The personal consumption price expenditures (PCE) price index rose 3.3 percent in July compared with 12 months earlier, the Bureau of Economic Analysis said Thursday. This was the first acceleration in PCE inflation since April and follows the three percent reading in June.

The PCE price index climbed 0.2 percent compared with a month earlier, matching the June gain and up from May’s 0.1 percent. Before rounding, month-to-month inflation actually edged up a bit, rising 0.213 percent compared with June’s 0.205 percent.

Services prices rose 0.4 percent for the month and goods prices declined by 0.3 percent. Food prices climbed 0.2 percent. Energy prices rose 0.1 percent.

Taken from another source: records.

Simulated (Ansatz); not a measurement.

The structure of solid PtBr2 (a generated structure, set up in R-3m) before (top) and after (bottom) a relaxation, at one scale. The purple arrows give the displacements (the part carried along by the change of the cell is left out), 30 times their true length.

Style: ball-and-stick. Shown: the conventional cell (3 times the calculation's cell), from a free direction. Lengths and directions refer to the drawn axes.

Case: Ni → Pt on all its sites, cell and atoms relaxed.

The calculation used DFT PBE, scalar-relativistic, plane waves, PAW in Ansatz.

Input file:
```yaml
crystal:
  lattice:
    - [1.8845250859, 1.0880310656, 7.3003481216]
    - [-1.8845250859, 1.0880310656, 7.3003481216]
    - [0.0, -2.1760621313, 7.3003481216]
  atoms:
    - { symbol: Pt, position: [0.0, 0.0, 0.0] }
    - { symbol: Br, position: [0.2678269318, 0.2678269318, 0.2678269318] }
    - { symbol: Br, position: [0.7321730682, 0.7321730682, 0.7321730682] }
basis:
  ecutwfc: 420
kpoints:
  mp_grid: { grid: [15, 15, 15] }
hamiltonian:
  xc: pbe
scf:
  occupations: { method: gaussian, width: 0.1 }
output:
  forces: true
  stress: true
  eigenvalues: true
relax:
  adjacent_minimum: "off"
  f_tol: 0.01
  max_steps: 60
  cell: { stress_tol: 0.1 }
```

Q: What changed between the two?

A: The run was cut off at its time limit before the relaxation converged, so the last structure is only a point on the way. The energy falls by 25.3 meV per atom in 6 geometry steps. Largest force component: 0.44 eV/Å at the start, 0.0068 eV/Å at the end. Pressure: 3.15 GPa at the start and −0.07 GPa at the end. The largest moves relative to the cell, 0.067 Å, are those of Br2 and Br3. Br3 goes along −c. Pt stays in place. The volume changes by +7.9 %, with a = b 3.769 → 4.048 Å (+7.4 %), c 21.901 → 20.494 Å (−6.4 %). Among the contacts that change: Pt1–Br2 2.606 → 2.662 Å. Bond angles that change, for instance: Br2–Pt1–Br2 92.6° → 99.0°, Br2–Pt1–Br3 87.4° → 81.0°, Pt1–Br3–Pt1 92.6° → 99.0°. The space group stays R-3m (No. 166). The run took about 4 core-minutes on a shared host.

Core PCE inflation, which excludes food and energy costs, rose 4.2 percent on an annual basis, up from June’s 4.1 percent reading. On a monthly basis, core PCE prices were up 0.2 percent, matching the June figure after rounding and slightly exceeding it prior to rounding.

The Federal Reserve uses the PCE price index in setting its two percent target for inflation and in the public forecasts of Fed members that get released every other meeting. It is similar to the more familiar consumer price index, although the weights assigned to categories of spending differ. The PCE index also includes spending by nonprofits and prices not directly paid by consumers, such as health care costs paid by employers. The PCE index also reflects consumers switching around their spending priorities as relative prices change.
Investors breathed a sigh of relief that inflation had not accelerated more, sending futures linked to the major indexes higher on Thursday before the opening bell.

The increase in the PCE price index suggests that the Fed’s efforts to bring inflation down to its two percent target still faces major challenges and that the road to lower inflation will not be smooth or straight.